Many companies, especially software development teams, decide to employ agile methodologies, which are flexible and speed up project execution. For years, Scrum has been the most popular such methodology among development teams, albeit it has certain limitations. And so does Kanban, which is considered an intuitive tool for simple project management.
Agile project management frameworks
Before software development practitioners signed the Agile Manifesto, agile working methods were used in the manufacturing industry. Given the number of frameworks available, the question arises: does the world need another agile framework? The variety of approaches makes it easier to find a solution tailored to your project. Over the years, the following frameworks have emerged:
- Lean Management – designed to improve efficiency, reducing so-called waste by introducing the ‘pull’ system (the delivery of a sufficient amount of material at the right time and place).
- Scrum – a flexible and iterative approach to project management. In Scrum, a team needs to estimate tasks and deliver the working part of the product within a given cycle time.
- Kanban – an agile method that utilizes Kanban boards for workflow visualization.
- Scrum@Scale / Scrum of Scrums – a scalable technique to bring together multiple teams cooperating on a complex project.
- Enterprise Scrum – bottom-up agile transformation at a hierarchical level.
- Agile Portfolio Management – developed to manage a comprehensive project portfolio.
- Spotify Model – a startup approach, the main goal of which is to learn from mistakes through experiments. It requires fast decision-making and a swift product implementation process.
- Disciplined Agile – focused on individuals. It leaves the choice of the best agile methodology to accomplish tasks to team members.
- SAFe (Scaled Agile Framework) – for working in large teams engaging many employees (e.g., several hundred people).
- LeSS – Large Scale Scrum – designed for projects involving many small teams working on one Product Backlog.
- Nexus – focused on establishing connections, fostering communication and removing dependencies in complex projects.
- Extreme Programming – an agile software development framework suitable for projects with frequent changes in requirements and workload.
- Crystal – enhances one of the agile values, namely “individuals and interactions over processes and tools”.
For the purposes of our article, we will focus on Scrum and Kanban – the frameworks which Scrumban draws upon. Let’s revise the very basics.
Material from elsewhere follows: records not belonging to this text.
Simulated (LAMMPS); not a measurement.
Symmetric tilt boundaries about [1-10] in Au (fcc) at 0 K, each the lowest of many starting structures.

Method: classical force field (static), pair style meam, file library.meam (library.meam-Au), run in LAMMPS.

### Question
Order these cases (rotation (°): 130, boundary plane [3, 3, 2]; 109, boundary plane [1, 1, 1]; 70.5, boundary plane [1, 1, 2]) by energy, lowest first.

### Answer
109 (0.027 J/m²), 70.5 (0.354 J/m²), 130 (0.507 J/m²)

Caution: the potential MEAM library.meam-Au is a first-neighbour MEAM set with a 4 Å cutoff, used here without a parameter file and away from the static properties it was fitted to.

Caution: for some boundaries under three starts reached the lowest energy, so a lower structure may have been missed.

Should you be interested in Agile project methodologies, read our complete guide!
Scrum vs Kanban
Scrum is based on 3 principles: Inspection, Adaptation and Transparency. Scrum teams, consisting of the Development Team, Scrum Master and Product Owner, are guided in their work by 5 values: Commitment, Respect, Courage, Openness, and Focus. This working model is characterized by the occurrence of Sprints (1-2-week iterations) in which a self-organized team delivers small but functioning parts of the product. Scrum assumptions and best practices are included in a Scrum Guide that helps Scrum teams use the potential of a Scrum mindset. Scrum includes meetings such as Sprint Planning, Daily Standups, Refinement, Retrospection, and Sprint Reviews, which help teams organize their work and track its progress.
Who is Scrum for?
Scrum is designed for companies in which small teams work on simple products and there are no complex dependencies between teams and their members. Scrum will help to speed up the product delivery and improve its quality.
Kanban (Japanese: Kàn, Sign; and Bǎn, Board, Paper) is an agile method that allows you to gain a better insight into processes and workflows through visualization using Kanban boards (divided into sections, e.g. To Do, In Progress, Completed). Kanban does not include responsibilities and meetings but allows you to incrementally develop the product. The main objective is to minimize the number of tasks whose status is listed as “in progress” (for this purpose, you set a WIP limit in Kanban).
Who is Kanban for?
Kanban is the right choice for teams working on simple projects that want to identify and remove bottlenecks to improve their work.
Scrum and Kanban = Scrumban
According to the latest annual “State of Agile” report, one-tenth of respondents declared that a Scrumban approach is used in their organization. This hybrid concept was introduced by Corey Ladas, who had worked using Lean and Kanban methodology. Scrumban was developed to overcome certain limitations and lead the way to transition from Scrum / Kanban to an even more flexible approach. By combining both approaches, you can take advantage of the opportunities they offer without restricting yourself in certain areas. Scrumban should facilitate project work and increase efficiency. How can this be achieved?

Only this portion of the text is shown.